Perception and mental accounting

Perception is based upon mental accounting and the top example included in this topic is website design, as it is often required to reduce the customer’s perception of price while remaining transparent (and thus increasing levels of trust).

So how does one reduce price perception? One of the best methods is to include the monthly investment of a purchase, instead of the full price. The full price can be placed on a separate downloadable document to comply with standards of transparency. If you sell mattresses, for example, your page can mention that the average person sleeps eight hours a day and your mattresses last for ten years, meaning your mattresses cost just five dollars a month. System One only takes into account what it sees. So this method caters to automated behaviours. Your visitor might then use his or her own calculation to check this price. If they come to the same amount, this only improves their System Two impression of your company.

Once you mention the price per month, a period of comparison-making begins. Because everything is relative, your visitors compare this price with other monthly costs, like the electricity bill, mortgage or rent, and salary. These are all hefty sums. In comparison, five dollars is nothing. This is an example of the WYSIATI principle – What You See Is All There Is.

Rationalising

We are not as rational as we would like to assume. People come up with reasons, alibis and explanations for behaviours long after these behaviours have already been carried out and long after the decision to behave that way has been made.

System Two is constantly trying to justify each and every behaviour. It does not have to give the real reasons why a decision was made but is more developed to appease the person in question of his or her rationality. When asked why you bought that very expensive pair of blue shoes, the response “Because I liked the colour” is not enough of a reason for many. Humans rationalise and justify using sentences such as, “Because my old shoes are worn and these ones will last for years”. This makes a large spend much more acceptable. In other words, rationalising calms and soothes us and tells us we have made the right decision.

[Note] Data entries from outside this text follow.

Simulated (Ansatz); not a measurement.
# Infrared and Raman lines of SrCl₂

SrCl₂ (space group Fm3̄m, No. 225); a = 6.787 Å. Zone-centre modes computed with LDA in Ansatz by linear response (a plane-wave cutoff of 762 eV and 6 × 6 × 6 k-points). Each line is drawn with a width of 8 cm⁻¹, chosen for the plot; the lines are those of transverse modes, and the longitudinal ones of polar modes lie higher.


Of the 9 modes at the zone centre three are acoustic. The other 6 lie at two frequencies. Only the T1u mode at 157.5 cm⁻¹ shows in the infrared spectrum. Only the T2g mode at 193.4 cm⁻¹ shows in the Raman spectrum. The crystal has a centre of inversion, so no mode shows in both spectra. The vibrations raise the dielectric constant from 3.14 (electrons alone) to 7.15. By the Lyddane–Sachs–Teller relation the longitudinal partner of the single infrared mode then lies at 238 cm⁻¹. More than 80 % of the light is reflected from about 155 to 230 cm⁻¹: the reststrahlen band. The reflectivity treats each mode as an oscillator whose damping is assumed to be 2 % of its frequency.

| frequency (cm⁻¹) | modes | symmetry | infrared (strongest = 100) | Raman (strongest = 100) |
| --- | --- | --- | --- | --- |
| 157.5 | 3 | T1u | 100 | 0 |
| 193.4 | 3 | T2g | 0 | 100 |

But what is often forgotten is that rationalisation usually occurs after a decision has already been made. This is the work of System Two. As regards the example of the blue shoes, System One was an automatic response to the colour of those shoes. An instant attraction. The equivalent of clicking on Like rather than typing out a comment.  System Two approaches are whatever the website mentions to increase the feeling of rational thought. They might place this pair of blue shoes next to an expensive designer pair of blue shoes (an approach many fashion magazines have been using for decades).

Furthermore, as e-commerce sites are required to include a returns policy, increasing ‘calming’ rationalisation can be a very important tool.

Conversion Rate Optimisation psychology

Online marketers influence the customer journey. Psychologists call this customer journey a set of behavioural steps. Based on these steps, we can test hypotheses and so influence the customer journey. Ideally, you should use several tests to prove the same hypothesis.

When several hypotheses have been proven you start to learn more about the real influence of the behavioural steps within the customer journey. These steps do not only occur on the website; multiple devices can be used at different times. This needs to be taken into consideration during testing, otherwise your insights into the customer journey will be lacking in data and even wrong.

Sales may be the Achilles heel in the start-up landscape, but fortunately this is something that can be mastered with popular misconceptions regarding start-up sales left far behind. Aaron Ross, sales director of the American technology giant Salesforce was able to generate US$100 million in recurring income within a few short years. This was not through increasing the number of sales staff but a path that led him through predictable lead generation and proper identification of target companies and customers, creating lists, and following outreach campaign conversions throughout the sales funnel using the original sales team. Only after this basic foundation had been achieved did sales staff begin to specialize. This approach is worthwhile considering, as it does not involve additional staff but growth through a more accessible approach and specialization only once this growth begins.  One member of the sales team might be responsible for demos and redeeming deals, the other for generating and qualifying leads and so on. A supervisor will record and document the entire process for each seller to ensure reliable data.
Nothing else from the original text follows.